Sending journalists to a phone sex outfit when they dial a phone number to connect to folks at the G20 meeting gives the administration’s claims of transparency a whole new meaning. Of course, the administration once again demonstrates that caring about accuracy – especially in cases like this, when news needs to be reported – is something to be sarcastically dismissed.
There was better transparency in the administration’s warnings that this year’s budget was going to be “expensive”. And though many of us told them we didn’t want it, both the House and Senate have gone ahead and put multi-trillion dollar deficit budget proposals on the table anyway. Burying our nation’s as-yet-to-be-born grandchildren under an incomprehensible amount of debt.
This goes splendidly with today’s announcement that unemployment has reached 8.5% nationwide, the highest it has been since 1983 (when we had 23% less people living here).
But if Representative Jack Murtha has his way, that niggling little problem won’t affect some people. He’s trying to score some $20 million in earmarks for current or former clients of PMA; included in the $134 million he’s earmarking overall.

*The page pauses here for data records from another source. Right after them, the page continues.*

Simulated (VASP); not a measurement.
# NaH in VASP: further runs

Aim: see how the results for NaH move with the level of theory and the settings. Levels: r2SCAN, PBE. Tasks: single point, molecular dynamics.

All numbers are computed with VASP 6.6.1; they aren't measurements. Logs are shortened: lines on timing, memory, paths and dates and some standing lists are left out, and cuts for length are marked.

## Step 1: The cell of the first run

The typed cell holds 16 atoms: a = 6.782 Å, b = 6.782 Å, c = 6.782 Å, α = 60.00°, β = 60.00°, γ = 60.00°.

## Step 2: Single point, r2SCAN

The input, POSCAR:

I had to laugh at an article about the still-undecided Senatorial election in Minnesota. Politico reports that Democrats are loading their guns against Norm Coleman (R), on the chance he prevails and so adds another Republican voice in the Senate. J.B. Poersch, executive director of the Democratic Senatorial Campaign Committee, is quoted as saying, “These [several unresolved investigations] are really serious ethical issues, and the longer Republicans entangle themselves with someone like Coleman, the more damage he does to them. We’re going to bring them up anyway, but they would be better off if he was out of the Senate.”
He could have been talking about almost anyone in Washington. Exactly how do they manage to say such things with a straight face?